Home My Page Projects Barra
Summary Activity Tracker Lists News SCM Files Mediawiki

InriaForge

Main Page

From Barra Wiki
Jump to: navigation, search
File:Bara.jpg
Barra Simulation Framework

Contents

Barra - NVIDIA GPU Architecture Simulator

What is Barra

Barra simulates CUDA programs at the assembly language level (Tesla ISA). Its ultimate goal is to provide a 100% bit-accurate simulation, offering bug-for-bug compatibility with NVIDIA G80-based GPUs. It works directly with CUDA executables; neither source modification nor recompilation is required.

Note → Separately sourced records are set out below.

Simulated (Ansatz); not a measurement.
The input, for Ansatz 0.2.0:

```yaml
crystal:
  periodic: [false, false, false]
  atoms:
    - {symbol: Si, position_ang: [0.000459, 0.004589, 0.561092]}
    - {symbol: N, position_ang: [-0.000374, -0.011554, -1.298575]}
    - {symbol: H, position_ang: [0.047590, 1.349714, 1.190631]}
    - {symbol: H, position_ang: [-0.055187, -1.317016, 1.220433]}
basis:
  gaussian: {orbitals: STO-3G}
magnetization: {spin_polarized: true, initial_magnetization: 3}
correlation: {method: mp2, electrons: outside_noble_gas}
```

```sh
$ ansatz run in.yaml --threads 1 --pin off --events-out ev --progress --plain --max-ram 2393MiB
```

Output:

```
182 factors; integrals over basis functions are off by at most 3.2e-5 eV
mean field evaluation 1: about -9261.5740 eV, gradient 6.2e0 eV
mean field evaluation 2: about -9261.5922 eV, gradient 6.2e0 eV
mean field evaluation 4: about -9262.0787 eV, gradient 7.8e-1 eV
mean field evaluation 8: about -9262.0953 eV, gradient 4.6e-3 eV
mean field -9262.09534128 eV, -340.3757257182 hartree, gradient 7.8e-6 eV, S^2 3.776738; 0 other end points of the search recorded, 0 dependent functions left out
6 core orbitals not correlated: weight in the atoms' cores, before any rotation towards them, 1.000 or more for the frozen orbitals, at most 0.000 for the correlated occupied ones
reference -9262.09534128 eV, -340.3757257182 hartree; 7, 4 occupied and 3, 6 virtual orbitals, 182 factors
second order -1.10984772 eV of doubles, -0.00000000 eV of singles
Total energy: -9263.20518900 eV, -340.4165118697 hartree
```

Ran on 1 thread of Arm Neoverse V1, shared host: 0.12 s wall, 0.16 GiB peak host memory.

Barra is primarily intended as a tool for research on computer architecture, although it can also be used to debug, profile and optimize CUDA programs at the lowest level.

Project page

Getting Barra

Source Tarballs

Development source repository

Quick start

See the Barra Tutorial.

What's new?

See the Changelog.

Installation

Supported Platforms

Barra was tested on GNU/Linux i386 and x86_64. It should be easily portable to Win32 with Cygwin and to Mac OS X, but this has not been tested so far.

Binary packages require a CPU with SSE2 support (Intel Pentium 4, AMD Athlon 64 or newer), and a compatible Linux distribution.

Tested platforms:

  • Fedora 18 x86_64
  • Ubuntu 8.04 x86_64
  • Ubuntu 8.10 i386
  • Debian Lenny x86_64

CUDA 2.0, 2.1, 2.2 and 2.3 are supported, as well as CUDA 3.0 beta (configured for non-ELF cubins).

Requirements

Binary package:

  • libc6 (>= 2.7)
  • libstdc++6 (>= 4.2)
  • libxml2 (2.6.30 recommended)
  • ncurses (>= 5.6 recommended)
  • zlib (1.2.3 recommended)
  • libboost-thread1.35

Sources:

  • Development versions of the above packages
  • automake (1.10 recommended), autoconf
  • libtool (2.2.4 recommended)

Installing

From sources:

Refer to Compiling Barra.

If either of these fail, please read Barra Troubleshooting.

Working With Barra

Barra is made of a simulator and a driver. The Barra driver is a dynamic library which exports the same symbols and API as the CUDA Driver library (libcuda.so/cuda.dll).

How Does It Work?

To simulate a CUDA program which uses the Driver API, we temporarily replace the NVIDIA-provided CUDA Driver library with our Barra library by setting the LD_LIBRARY_PATH or PATH variable. This way, cuXxx calls are redirected to the Barra driver, which can then configure and run the simulator as if it were an actual GPU. When cuLaunch or cuLaunchGrid is called, control is transferred to the simulator for execution.

Programs that use the CUDA Runtime API are still linked with the official CUDA Runtime library provided by NVIDIA (libcudart.so/cudart.dll). This Runtime library is only a wrapper over the Driver library, which translates cudaXxx calls into cuYyy calls. We can then trick the Runtime library into using our driver instead of NVIDIA's driver, just as we do with programs using the Driver API directly.


How To Use It?

Let's assume we want to simulate the matrixMul sample of the NVIDIA CUDA SDK under GNU/Linux and Barra was installed in /usr/local/barra-0.4-linux_x86_64.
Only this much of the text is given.